Are you looking to better prepare your company for ownership transition now or in the future?

The August MN Supplier Match Roundtable helped businesses explore key issues around business succession and transition planning. Are you looking to better prepare your company for ownership transition now or in the future? Our succession and transition experts provided helpful hints in areas such as ESOP conversion, Cooperative (Co-op) business models, business valuation, family business succession plans and more. 

 

How to find your business's valuation and locate a buyer 

 

"Obviously the seller's perception is, 'Hey, I worked my entire life in this business and it's worth more than the historical financial performance.' And the buyer is saying, 'Well, no, this is worth only what I can cashflow.'... I tell all the sellers that, first of all, try to identify a strategic buyer where two plus two equals six.

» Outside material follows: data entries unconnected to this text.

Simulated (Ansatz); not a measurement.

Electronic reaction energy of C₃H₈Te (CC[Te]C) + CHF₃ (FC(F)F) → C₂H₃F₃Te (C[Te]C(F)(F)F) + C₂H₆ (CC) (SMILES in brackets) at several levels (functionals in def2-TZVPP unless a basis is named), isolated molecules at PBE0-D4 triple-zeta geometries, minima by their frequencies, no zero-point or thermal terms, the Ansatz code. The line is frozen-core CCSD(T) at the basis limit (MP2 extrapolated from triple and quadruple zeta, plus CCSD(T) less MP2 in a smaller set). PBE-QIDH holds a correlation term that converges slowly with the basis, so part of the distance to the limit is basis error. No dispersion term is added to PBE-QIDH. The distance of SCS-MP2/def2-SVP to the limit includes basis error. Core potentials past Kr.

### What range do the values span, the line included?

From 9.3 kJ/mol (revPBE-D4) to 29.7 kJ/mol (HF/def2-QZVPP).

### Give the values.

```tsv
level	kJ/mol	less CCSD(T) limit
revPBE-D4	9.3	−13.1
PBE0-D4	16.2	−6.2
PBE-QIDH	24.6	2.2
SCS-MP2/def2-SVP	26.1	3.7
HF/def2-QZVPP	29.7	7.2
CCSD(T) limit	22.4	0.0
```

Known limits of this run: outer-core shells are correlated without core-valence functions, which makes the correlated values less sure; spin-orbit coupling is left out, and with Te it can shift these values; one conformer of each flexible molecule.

"There's another reason for the buyer to buy the business beside the historical financial performance. But if there isn't one of those, buyers want three things. If they're going to invest cash in the business, they want a return on the cash. If they're going to borrow money to buy the business, they want to be able to service that debt comfortably.  And then number three, if they're going to work in the business, they want a decent salary for their time and effort. The historical cashflow of the business needs to do those three things. And if it does, the business is more than likely going to sell."

 

Scott

Scott Hislop
President/Owner
Transworld Business Advisors of Minnesota

 


 

Are you considering ESOP conversion as a transition strategy?

 

"What is an ESOP? It's a unique type of qualified retirement plan, and actually they began in 1974. They've been around for quite a while. Right now, there are approximately 275 ESOP companies in Minnesota. Per capita, that's the most ESOPs of any state. We have the momentum here for an ESOP and was that best for, and I'm going to talk about that a little bit later, too. An owner can decide when selling to an ESOP 10% of the business, 50%, 100%, whatever the owner feels comfortable with at the time, or maybe even wants to stay in the business for a while. There's real flexibility there. The beauty of an ESOP is that there's no cost to the employees. It's funded out of future earnings of the business. Most companies still have a 401k that they would match, but an ESOP there's no cost to the employees."

 

Sue

Sue Crockett
Executive Director
Minnesota Employee Ownership Center (MNCEO)

 


 

 

Are you considering Co-op conversion as a transition strategy?

 

"What is a worker co-op? They are businesses owned and controlled by the members of the co-op and the members are any eligible employee that wants to buy a share of common stock. This common stock lets them have governance rights and profit sharing rights. Typically what that governance rate is, is they can vote for the board of directors that oversees the co-op. On a day-to-day basis, traditional management structures are typically held in place. For example, like another corporation would do the board hires, a general manager who then oversees the operations."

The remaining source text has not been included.